I can’t sit around and not buy stock, but it’s a hard task at the moment to find something interesting. So it’s ironic I’m buying Shell today.
It is perhaps some kind of condemnation of the market that a company so huge and so pivotal can have a 7 p/e and a 5% dividend.
For Shell to have these value investment style ratios suggests something is either supressing the price or that these low valuations should in fact be the benchmark for the FTSE 100, a frightening prospect at such low levels.
Oil is hardly going out of favour anytime soon, so I can’t really understand such a bargain basement valuation.
I have wondered about this from time to time and the share price has crept up as I have.
I wonder if a company this large is either held back by hedging or is just too large to be right priced by a market where liquidity has been shrinking.
Shrinking liquidity is a sign of a market that is not functioning properly. It is a sign that there is a hole below the waterline dragging on values. This can be because someone is draining money away through a loop hole.
This could well be the case but I am tempted to believe it is the money flow of the last decade, away from equities, that keeps the mammoth companies at a discount.
All things being equal the company should have a 14 p/e, so the share price should double, given enough time.

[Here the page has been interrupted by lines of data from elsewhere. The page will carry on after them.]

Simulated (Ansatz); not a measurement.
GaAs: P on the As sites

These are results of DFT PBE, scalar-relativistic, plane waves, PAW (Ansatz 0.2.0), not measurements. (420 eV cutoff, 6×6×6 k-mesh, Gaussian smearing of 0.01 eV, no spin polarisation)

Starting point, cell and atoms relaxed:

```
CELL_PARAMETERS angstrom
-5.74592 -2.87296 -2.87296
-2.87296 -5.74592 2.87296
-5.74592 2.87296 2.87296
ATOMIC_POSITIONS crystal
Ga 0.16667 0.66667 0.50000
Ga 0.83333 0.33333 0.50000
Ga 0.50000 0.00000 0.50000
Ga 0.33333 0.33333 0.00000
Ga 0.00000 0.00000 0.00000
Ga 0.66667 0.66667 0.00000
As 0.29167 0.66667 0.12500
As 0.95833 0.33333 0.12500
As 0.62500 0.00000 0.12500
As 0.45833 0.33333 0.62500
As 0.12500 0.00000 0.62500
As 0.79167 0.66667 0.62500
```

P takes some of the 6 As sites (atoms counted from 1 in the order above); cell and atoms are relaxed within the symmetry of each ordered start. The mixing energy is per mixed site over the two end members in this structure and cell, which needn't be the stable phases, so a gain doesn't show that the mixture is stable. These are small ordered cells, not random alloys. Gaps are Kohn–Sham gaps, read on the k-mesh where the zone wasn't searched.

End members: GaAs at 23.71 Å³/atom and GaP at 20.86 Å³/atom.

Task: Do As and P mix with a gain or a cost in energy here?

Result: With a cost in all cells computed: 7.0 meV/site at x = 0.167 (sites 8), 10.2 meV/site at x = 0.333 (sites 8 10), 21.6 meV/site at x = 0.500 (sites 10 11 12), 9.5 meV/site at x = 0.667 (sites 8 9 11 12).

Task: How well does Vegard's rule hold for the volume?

I might as well sit on that trend and park some money in Shell rather than let the cash moulder. It will be frustrating to watch it only slowly rise but until I have a better home, I may as well invest.
This will bring my latest portfolio up to 21 stocks, which is not as diverse as I like but it is diverse enough. I might limit myself to 25 for this portfolio and force myself to have a tighter focus. This higher risk will demand more of my stock picking and potentially enhance my return. This might prove necessary anyway, if I can’t find enough picks more exciting than Shell.